Chainalysis recently published its fourth annual research synthesis work, featuring its Global Crypto Adoption Index. The research report shows a range of on-chain data and real-world data on countries leading in grassroots crypto adoption.
The results show Asian and African countries in the lead, particularly in terms of retail crypto services and average amount value received from decentralized finance.
The Chainalysis research methodology provides a comprehensive picture by combining five distinct metrics, from on-chain values received at centralized and decentralized (DeFi) exchanges to peer-to-peer (P2P) trade volume. All these metrics are fine-tuned by variables like purchasing power parity (PPP) per capita, providing a more nuanced view of actual grassroots adoption.
While web traffic patterns to cryptocurrency services and protocol sites are used to derive transaction volumes, Chainalysis acknowledges the potential shortcomings due to VPN use. Still, with data encompassing hundreds of millions of transactions and 13 billion web visits, the firm believes in the robustness of its findings.
India tops the index, ranking first overall, despite ranking only 5th in P2P exchange trade volume ranking. Nigeria, Vietnam, the U.S. and Ukraine follow suit, with Indonesia and the Philippines ranking 6th and 7th overall.
According to Chainalysis, a key finding in the study is how the aforementioned countries which represent Central and Southern Asia and Oceania as a region are rapidly becoming major players in the crypto space. Despite this change, however, each country within the region showcases different adoption patterns, influenced by unique usage trends and the popularity of specific services (which differs on a case to case basis). In a previous report, Chainalysis highlighted growth in the MENA region (Middle East & North Africa), in particular from Turkey and Egypt.

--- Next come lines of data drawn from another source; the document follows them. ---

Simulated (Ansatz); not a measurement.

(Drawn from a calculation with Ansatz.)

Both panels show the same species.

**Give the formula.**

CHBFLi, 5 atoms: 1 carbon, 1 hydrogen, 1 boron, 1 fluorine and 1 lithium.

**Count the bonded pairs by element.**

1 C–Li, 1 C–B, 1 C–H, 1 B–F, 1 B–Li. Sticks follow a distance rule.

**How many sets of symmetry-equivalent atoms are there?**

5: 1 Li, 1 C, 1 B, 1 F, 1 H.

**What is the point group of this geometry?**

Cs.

Chainalysis claims that on a global scale, grassroots crypto adoption has witnessed a downturn. Yet, when zooming in on lower middle income (LMI) countries (as classified by the World Bank) based on gross national income (GNI) per capita, a different narrative emerges. LMI countries, which encompass nations like India, Nigeria, and Ukraine, have seen a robust rebound in grassroots crypto adoption. Remarkably, they are the only economic bracket whose crypto engagement levels now exceed those of Q3 2020.
This rise in LMI countries is significant, given that they represent 40% of the global population and are often characterized by dynamic economies and growth potential. The data suggests that as this demographic grows more active in crypto, shaping policy and adoption to suit their specific needs is a necessity for crypto platforms and services to adapt to the market’s shifting needs.
It’s a stark contrast to what’s been happening on the grassroots level for emerging economies. Such a contrast signals one or two things: crypto can be for anyone and is for everyone, but the regulatory oversight that frames policymaking and implementation for crypto may hinder participation across a diverse socio-economic spectrum.
Disclaimer: This article is provided for informational purposes only. It is not offered or intended to be used as legal, tax, investment, financial, or other advice.